You never heard of Einstein-Rosen Bridges but that “instant hole” doorway between your living room and an office 100 miles away just became another step closer to reality. The journey has a long way to go though. A new theory suggests that “wormholes,” at least when it comes to the portals thought to exist between black holes, “may be stable after all.”
Bridges between dimensions
Some “wild new” findings “contradict earlier predictions that these hypothetical shortcuts through space-time would instantly collapse.”
when it comes to the math of relativity physics, tiny differences produce huge varieties of results in the theoretical models. Short-circuit bridges between black holes called wormholes have been argued about for years.
When physicists work relativity calculations through their computers, they feed in data about things like “a mass or an arrangement of particles.” After thinking about it for a while, “the machine spits out how that collection will behave over time due to gravity.”
Ever since Einstein, it’s all about movement in space and time. “Objects start at certain physical coordinates, they move around, and they end up at other coordinates.” Things get really fuzzy when the topic of hyper-dimensional “bridges” comes up.
If you want to tell someone how to meet you somewhere, you may give them a map. You could also give them some GPS coordinates. Both of those “metrics” work and you can choose which works best for your particular application.
When thinking about bridges between black holes, the experts have some choice in metrics too. One that comes up first involves the magic line where anything that crosses will never be able to escape.

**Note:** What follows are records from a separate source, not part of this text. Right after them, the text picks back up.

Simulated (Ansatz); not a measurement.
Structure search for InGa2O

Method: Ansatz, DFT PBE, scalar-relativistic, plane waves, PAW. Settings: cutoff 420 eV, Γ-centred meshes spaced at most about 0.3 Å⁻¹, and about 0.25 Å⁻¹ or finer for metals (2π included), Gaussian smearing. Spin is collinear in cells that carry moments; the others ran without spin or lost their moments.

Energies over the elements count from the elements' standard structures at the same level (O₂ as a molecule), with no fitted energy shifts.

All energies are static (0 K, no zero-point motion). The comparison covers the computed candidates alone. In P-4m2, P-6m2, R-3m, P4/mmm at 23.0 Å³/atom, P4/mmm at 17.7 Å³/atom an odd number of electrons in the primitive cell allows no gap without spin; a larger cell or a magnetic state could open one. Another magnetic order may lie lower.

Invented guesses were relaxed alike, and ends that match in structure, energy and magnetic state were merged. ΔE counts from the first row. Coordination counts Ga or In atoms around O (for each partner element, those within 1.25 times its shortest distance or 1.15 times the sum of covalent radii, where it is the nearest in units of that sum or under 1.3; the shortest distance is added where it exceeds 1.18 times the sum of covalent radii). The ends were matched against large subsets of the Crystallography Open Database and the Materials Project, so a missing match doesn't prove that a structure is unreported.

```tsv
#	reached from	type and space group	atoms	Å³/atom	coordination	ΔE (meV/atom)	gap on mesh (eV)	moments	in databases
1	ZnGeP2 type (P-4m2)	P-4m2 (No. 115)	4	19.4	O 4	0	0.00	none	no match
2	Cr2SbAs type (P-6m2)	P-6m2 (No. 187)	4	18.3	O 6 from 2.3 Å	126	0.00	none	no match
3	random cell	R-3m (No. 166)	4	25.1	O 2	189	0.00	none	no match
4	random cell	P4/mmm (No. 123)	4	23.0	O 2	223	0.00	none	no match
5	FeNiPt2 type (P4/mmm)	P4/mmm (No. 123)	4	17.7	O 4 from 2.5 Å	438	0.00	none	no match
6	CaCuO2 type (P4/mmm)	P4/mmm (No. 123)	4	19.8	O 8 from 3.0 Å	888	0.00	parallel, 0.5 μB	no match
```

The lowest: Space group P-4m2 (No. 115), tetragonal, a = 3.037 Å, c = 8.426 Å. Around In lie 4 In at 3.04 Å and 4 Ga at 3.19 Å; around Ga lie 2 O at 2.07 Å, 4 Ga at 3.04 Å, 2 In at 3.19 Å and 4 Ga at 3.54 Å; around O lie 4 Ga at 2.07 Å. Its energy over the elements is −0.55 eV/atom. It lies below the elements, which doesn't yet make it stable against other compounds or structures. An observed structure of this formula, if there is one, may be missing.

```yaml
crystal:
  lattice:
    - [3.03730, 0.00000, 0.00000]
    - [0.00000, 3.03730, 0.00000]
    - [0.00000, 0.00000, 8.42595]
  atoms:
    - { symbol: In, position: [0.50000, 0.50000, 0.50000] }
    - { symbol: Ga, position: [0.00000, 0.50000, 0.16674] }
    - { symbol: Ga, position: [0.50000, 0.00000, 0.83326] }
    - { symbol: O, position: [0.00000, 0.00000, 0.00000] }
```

Beyond the blue event horizon
One such metric to describe the critical boundary is the Schwarzschild metric. That method has a problem in that the “metric misbehaves at a particular distance from the black hole, a distance known today as the Schwarzschild radius or the event horizon.”
When a physicist says “misbehaves” they mean “that metric completely breaks down, and it can no longer distinguish between different points in space and time.” So, they re-baited the hook and tried again. That’s when they found bridges were looking more attractive.
The Eddington-Finkelstein metric describes exactly “what happens to particles when they reach the event horizon.” It was exactly what everyone expects. True, they do “pass right through and fall into the black hole, never to be seen again.”
The twist comes if you add another, mirror image, white hole. “The simplest way to construct a wormhole is to ‘extend’ the idea of a black hole with its mirror image, the white hole. This idea was first proposed by Albert Einstein and Nathan Rosen, hence the reason wormholes are sometimes called “Einstein-Rosen bridges.”
Instead of getting shredded down into whatever quarks are made up of, the Eddington-Finkelstein metric theorizes bridges that can be crossed. By using that math method, Pascal Koiran at Ecole Normale Supérieure de Lyon in France “could more easily trace the path of a particle through a hypothetical wormhole.”
He found that “the particle can cross the event horizon, enter the wormhole tunnel and escape through the other side, all in a finite amount of time. The Eddington-Finkelstein metric didn’t misbehave at any point in that trajectory.” The problem is that the configuration is more unstable than mercury fulminate.